Immersed in the Ether: Five Films by Iwai Shunji
- Hana & Alice
- 花とアリス
- Japan2004
- Iwai Shunji
- 135 DCP
- NR
- Immersed in the Ether: Five Films by Iwai Shunji
Screening Dates
“A great film … Iwai’s films are unabashedly populist, [but] this is not to say they’re simplistic … The sitcom-ish hijinks of Hana & Alice unfold against a backdrop of less idyllic realities that only become clear as the film progresses.”

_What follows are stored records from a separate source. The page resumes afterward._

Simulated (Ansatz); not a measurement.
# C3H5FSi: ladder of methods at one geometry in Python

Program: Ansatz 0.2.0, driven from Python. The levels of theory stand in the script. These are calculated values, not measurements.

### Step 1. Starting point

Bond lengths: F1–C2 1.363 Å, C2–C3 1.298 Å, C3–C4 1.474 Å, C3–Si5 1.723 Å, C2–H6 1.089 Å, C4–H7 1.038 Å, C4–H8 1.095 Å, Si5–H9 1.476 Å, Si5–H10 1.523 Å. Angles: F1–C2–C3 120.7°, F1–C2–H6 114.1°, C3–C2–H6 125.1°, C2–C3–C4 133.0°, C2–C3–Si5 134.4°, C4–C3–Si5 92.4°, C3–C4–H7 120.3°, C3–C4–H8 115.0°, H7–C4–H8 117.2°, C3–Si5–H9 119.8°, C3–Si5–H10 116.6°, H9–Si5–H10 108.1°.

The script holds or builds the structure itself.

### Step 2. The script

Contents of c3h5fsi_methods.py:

Allison Willmore, The Independent Eye
The complications of Iwai Shunji’s modern melodramas always start with small acts of invention: letters, web posts, and romanticized white lies. Picking an improvised crush out of a morning commuter-train crowd, Alice (Aoi Yu) and Hana (Anne Suzuki) unintentionally threaten their close friendship by suggesting what it might be like for a man to enter their lives. Hana takes the prompt seriously, telling fellow student Masashi that he is suffering from amnesia—and is in love with her. As in a silent film comedy, the story is implanted, takes root, and grows into a domino effect of additional lies, card tricks, comical confusions, and, in Iwai’s unique touch, tangential plotlines of beauty and heartbreak. It’s a mark of the director’s curiosity that he devotes as much time to the central plot as he does ballet rehearsals and moments of parental estrangement. Hana & Alice would be the final collaboration between Iwai and Shinoda Noboru before the cinematographer’s untimely death.
In Japanese with English subtitles
DCP courtesy of Rockwell Eyes
“Unlike Lily Chou-Chou, here Iwai views his cast from an adult perspective, seeing the humour and the heartbreak simultaneously.”